Outreach
Background
California faces a complex agricultural, environmental, and legal crisis regarding the management of precious water and soils around the state. Most water supplies are either increasingly polluted groundwater or snowmelt stored in reservoirs whose construction and operation has devastated Pacific salmonid populations, among other aquatic and riparian organisms. Meanwhile, intensive agriculture and logging are eroding away fertile soils, which limits the sustainable use of farmland, snuffs riverine habitat, and imposes a legal quagmire in implementation of EPA’s Total Maximum Daily Load (TMDL) requirements. The complexity of problems require teams of experts cutting across disciplines and across academic-government-practitioner boundaries to work together to come up with solutions. Unfortunately, the University of California has systematically abandoned it expertise in the area of water science and sediment transport, as indicated by a steady decline of hydrology and sediment transport professors, destruction of hydraulics laboratories (O’Brien Hall at UCB and the Hydraulics Lab behind Veihmeyer Hall at UCD), and mothballing of remaining research flumes. Within this milieu, I am one of the last remaining experts on river hydraulics and sediment transport in the UC system and I am overwhelmed by the amount of requests I receive for help with these problems.
Overview
There are three elements to my Agricultural Experiment Station mission:
- AES mission-oriented outreach and a current, active, and approved AES project focused on providing technical support regarding evaluation of a) water operations at the watershed scale and b) alternative non-water riverine mitigation measures on river landforms and ecological functions toward achieving a sustainable balance of human water use and ecosystem services.

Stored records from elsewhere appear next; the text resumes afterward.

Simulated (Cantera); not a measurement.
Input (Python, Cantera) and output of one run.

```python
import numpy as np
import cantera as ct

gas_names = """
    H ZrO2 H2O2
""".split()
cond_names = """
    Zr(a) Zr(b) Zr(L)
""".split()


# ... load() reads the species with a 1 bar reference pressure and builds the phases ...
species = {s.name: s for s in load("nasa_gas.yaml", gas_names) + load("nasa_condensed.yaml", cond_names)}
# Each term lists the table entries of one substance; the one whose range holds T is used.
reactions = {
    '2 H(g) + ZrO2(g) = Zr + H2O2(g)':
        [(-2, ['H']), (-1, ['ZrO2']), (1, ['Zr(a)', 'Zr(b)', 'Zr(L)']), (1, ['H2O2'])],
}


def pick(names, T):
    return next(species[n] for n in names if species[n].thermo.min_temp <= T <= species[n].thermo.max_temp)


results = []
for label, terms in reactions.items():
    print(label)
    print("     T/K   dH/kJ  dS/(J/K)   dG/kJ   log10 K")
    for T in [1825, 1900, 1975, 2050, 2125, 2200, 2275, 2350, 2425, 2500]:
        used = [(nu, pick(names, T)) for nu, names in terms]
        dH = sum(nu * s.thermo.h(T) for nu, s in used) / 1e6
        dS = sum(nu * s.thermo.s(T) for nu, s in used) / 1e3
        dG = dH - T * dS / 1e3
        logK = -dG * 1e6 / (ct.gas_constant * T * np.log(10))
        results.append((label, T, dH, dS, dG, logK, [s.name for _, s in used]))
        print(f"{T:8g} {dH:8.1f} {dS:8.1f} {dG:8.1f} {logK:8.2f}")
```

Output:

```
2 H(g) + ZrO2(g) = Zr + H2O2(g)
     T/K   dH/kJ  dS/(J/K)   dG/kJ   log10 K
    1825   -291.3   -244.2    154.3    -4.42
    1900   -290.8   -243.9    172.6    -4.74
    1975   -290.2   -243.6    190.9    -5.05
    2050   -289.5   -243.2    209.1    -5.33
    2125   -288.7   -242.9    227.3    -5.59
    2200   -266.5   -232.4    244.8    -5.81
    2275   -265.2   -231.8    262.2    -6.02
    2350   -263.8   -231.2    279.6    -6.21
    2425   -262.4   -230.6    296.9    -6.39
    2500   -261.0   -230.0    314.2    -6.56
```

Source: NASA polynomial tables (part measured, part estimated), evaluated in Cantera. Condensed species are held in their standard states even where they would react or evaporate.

- Mission-related research on the effects of eroded farmland, rangeland, and wildland soils on river channels, the coastal zone, and the ocean.
- Additional research related to my AES mission
Mission-Oriented Outreach And Clientele
During the last five years I have adhered to a strict interpretation of mission-oriented outreach as activities that directly serve agricultural and environmental clientele. My primary area of outreach has been providing advice, technical analysis, and education to government agencies (e.g. USFWS, CDFG, USBR, DWR), non-governmental organizations (SYRCL and YRPF), water and power utilities (EBMUD, PG&E, CEC, YCWA), private landowners, and news media on the evaluation of river landforms and ecological functions when considering reservoir reoperations and alternatives to that in terms of in-channel river rehabilitation to a broad range of clientele. The reservoirs I have worked on provide water to farms throughout the Central Valley as well as population centers in Sacramento and the Bay Area. For a decade I have been the lead designer of river rehabilitation projects for the lower Mokelumne River. I also designed a river rehabilitation project for the Trinity River below Lewiston Dam and I designed a gravel augmentation pilot project for the Yuba River below Englebright Dam. In addition, I trained managers of the American and Feather Rivers, and they have used my rehabilitation framework to design multiyear projects on those rivers. Beginning in 2009 I began to advise the River Management Team of the Yuba Accord and I played a significant role in the development of a 5-year monitoring and evaluation plan that will guide water reoperations under the Accord, dam relicensing, and river rehabilitation in the Yuba basin. I participate in regular meetings of the Accord managers to help advise them on river management. I am also working with the California Energy Commission to investigate advanced methods for studying the effects of high elevation dams on river processes and ecological functions. In short, a substantial fraction of the large rivers draining the northern Central Valley are being influenced by my research and recommendations. In 2007 I was interviewed by a TV production company for a show about the hydraulics of Niagara Falls (“Conquering Niagara”) that premiered on the National Geographic Channel. That show appears on a regular basis on several cable channels.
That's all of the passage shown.